Adobe likes to whet our appetites for their new offerings and capabilities, introducing them and offering them first in private beta, then public beta, and, finally, in general availability. Hungry users often do not have to wait long for the progression, as Adobe serves up the offerings fairly fast. Following the launch of the new Firefly as an all-in-one home for creative tools and AI models, Adobe has been advancing new partner models, a Custom Model, a conversational, agentic interface (Project Moonlight), and a new Image Model (Image Model 5) to support that new Firefly direction.

When Adobe introduced Firefly, which went into public beta in March 2023, it kicked off creators’ journeys into AI-assisted tools and workflows. Since then, Adobe has continued to add more, better, and stronger AI capabilities, turning Firefly into something much more than an AI app. It has become the creator’s all-in-one AI studio, and Adobe says that is no accident, that Firefly was always built to live up to billing.
Firefly has been spreading its wings for some time now, resulting in the emergence of an all-new Firefly that launched at Max 2025, becoming an all-in-one home for top AI models (whether for imaging, video, sound, and more) in one subscription. It’s also the one-stop location for ideation, creation, and production, enabling users to take a project from concepting to completion without leaving Firefly.
By making Firefly a single home, Adobe is eliminating the confusion that occurs when users have to jump from site to use the various models and tools; it also eliminates a multitude of subscription fees, thanks to the growing number of partners Adobe has teamed up with. Firefly’s list of supported industry models has now reached 30, including new additions such as Kling.
Adobe has continued its GenAI expansion, most recently extending access to Firefly Custom Models, now in public beta, so users can create their own unique models trained on their personal images. Creatives simply upload their branded assets, and Firefly analyzes and trains a model that’s aligned to that aesthetic, capturing the style, character, or photographic look. The Custom Models preserve details like stroke weight, color palettes, lighting, and character features across generations, Adobe says, enabling exploration of new creative directions without losing visual consistency.
So, rather than starting from scratch each time a new project is initiated, the trained model becomes a reusable foundation that the user can build on time and again.
Previewed at Adobe Max 2025, Project Moonlight is seeing more daylight, as Adobe announced that it is expanding access to the Project Moonlight private beta. Project Moonlight is a conversational, agentic interface that works across Adobe apps to assist users. It understands a person’s own style by drawing insight from a person’s assets and libraries, helping them to brainstorm new ideas and generate content faster. Adobe describes it as a tool that lets the user become the creative director of their own world, guiding the direction while the system helps carry the work forward.
Adobe teased this interface at Adobe Max last October, and a few days ago the release transitioned into public beta.

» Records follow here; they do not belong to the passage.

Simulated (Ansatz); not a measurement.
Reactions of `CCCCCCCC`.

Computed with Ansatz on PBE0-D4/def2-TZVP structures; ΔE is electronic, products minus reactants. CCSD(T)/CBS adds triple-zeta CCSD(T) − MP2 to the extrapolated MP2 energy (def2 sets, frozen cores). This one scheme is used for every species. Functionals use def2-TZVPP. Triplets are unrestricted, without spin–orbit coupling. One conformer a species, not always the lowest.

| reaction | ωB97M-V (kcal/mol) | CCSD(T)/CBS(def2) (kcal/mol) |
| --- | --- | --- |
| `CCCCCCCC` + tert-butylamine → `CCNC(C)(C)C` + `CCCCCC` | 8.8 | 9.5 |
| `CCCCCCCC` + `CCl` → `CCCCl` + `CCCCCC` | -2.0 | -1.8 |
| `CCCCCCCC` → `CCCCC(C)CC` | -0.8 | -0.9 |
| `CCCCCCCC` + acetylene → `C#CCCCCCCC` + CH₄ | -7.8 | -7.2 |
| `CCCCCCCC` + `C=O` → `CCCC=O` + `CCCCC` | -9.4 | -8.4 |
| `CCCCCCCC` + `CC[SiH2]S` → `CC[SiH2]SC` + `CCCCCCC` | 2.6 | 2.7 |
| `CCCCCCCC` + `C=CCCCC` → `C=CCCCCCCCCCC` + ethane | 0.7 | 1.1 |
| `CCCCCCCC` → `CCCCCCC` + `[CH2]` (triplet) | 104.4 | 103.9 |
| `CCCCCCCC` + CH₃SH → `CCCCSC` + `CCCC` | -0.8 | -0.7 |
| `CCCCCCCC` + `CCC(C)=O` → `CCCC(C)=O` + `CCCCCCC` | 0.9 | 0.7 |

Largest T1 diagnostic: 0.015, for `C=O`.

And, finally, Firefly Image Model 5 has become generally available, Adobe’s most advanced image generation and editing model to date. Image Model 5 excels at generating photorealistic details, Adobe says, capturing lighting and texture, creating lifelike portraits of people with anatomic accuracy, generating complex, multi-layered compositions, and producing natural movement. It can generate images in native 4MP resolution without upscaling and produce sharp, detailed assets. Additionally, with Image Model 5, users can edit images with just a prompt.